Dec 01, 2009
By Dale Goldhawk
I say this view is nonsensical and the people who hold it are short-sighted and bigoted. And they’re violating the spirit of our Charter of Rights and Freedoms.
Are older workers prone to absenteeism, unable to upgrade their skills or less able to handle physical labor or high levels of stress? Baloney. I’m an older worker, holding down three jobs and a demanding volunteer position with a great deal of physical activity, travel, and high stress and I feel great.

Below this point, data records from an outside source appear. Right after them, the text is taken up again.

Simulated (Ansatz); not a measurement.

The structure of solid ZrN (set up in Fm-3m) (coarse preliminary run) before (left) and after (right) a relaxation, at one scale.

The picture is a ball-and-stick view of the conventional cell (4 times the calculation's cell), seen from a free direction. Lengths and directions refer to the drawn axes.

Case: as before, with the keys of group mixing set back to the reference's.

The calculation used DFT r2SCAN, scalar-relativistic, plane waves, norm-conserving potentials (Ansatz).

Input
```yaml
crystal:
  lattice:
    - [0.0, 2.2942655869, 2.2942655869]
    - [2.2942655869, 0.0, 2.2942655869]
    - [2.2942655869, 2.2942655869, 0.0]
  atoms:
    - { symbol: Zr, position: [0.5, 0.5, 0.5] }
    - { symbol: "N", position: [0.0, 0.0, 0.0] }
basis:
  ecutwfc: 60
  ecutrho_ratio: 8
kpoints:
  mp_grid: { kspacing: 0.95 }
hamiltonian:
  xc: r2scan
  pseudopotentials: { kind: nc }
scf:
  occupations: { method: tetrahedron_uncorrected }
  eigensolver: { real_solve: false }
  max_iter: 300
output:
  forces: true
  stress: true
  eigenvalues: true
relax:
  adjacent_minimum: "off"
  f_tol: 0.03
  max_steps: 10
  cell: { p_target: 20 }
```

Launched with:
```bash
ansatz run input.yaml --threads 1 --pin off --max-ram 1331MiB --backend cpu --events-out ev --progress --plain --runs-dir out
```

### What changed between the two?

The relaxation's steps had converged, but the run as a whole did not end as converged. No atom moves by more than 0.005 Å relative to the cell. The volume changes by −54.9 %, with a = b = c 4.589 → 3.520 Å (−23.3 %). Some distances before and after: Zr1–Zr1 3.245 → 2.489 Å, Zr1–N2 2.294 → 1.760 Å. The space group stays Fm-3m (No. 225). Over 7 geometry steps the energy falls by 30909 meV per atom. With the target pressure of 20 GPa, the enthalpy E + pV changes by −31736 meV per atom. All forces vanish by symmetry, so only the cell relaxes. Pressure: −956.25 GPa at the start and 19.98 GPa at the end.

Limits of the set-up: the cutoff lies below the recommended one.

Yes, I could get hit by a bus tomorrow but all the dire things that could happen to me could strike anyone in the labor force. I can’t remember when I was last absent from work. I’m up to date on the latest technologies I need in broadcasting including running a web site and Twittering daily. I’ll bet I know a heck of a lot more than any 30-year-old in my line of work and have more than 40 years experience from which to draw on as needed.
The bottom line is that I am only one of several million older people in this country willing and able to do anything thrown at us including work for pay, volunteerism, household chores, looking after the grandkids or anything else imaginable. I’m not special among all the Zoomers out there.
Age discrimination is as bad as racial, religious or gender bias. It should not exist in hiring, promoting, keeping a job, or getting training, benefits or pay. It shouldn’t exist in any venue. Age discrimination does exist, however, in many places including the workplace. And it is costing Canada a great deal of money; Zoomers are one of the fastest growing groups in Canada; they hold a great deal of the nation’s wealth in money, experience and skills. To bar the door to anyone over the age of 50, 60, 70, 80 or older based simply on the calendar is to rob the country of one of its strongest resources.
Age discrimination in employment is also illegal. Many labour agreements between employers and employees include anti-age-discrimination clauses. It can be illegal just to ask a job candidate his or her age.
Of course, legislation and labor agreements don’t really protect older people from discrimination because prospective employers can simply ignore job applications with resumes that mention previous employment back to 1960 or earlier. Employers can think up excuses for not hiring older people after seeing a few lines in faces of people they interview. It is very difficult to prove a complaint of age discrimination. Government ombudsmen won’t even take on such complaints despite the fact they are called “ombudsmen” (or ‘persons’); they simply refer the complainant to the provincial human rights commissions who are so bogged down in many issues, they may get around to age discrimination when we turn 100 (a young 100, mind you.)
It has been said that as Zoomers leave the workforce, they leave behind huge holes that can’t be filled by new workers. They take with them skills and experience that cannot be replaced. If this is true, then employers should be doing everything they can to retain older workers and to hire those who do want to continue in the workforce.
Here is a bit of heresy. Perhaps, because of their importance to individual companies and to the country at large, it should be made illegal not to hire older workers who exhibit the needed skills and experience in the job posting. It should be up to the employer to prove beyond a doubt that there was a good cause why an older person was not hired. It should not be up to an older person to make a complaint that will never be adjudicated. If anyone has, we have earned the right to first place in the job lineup.
Let’s face it, proportionately not that many of us want to or have to work for a living but those of us who do should not be abandoned just because of a few wrinkles.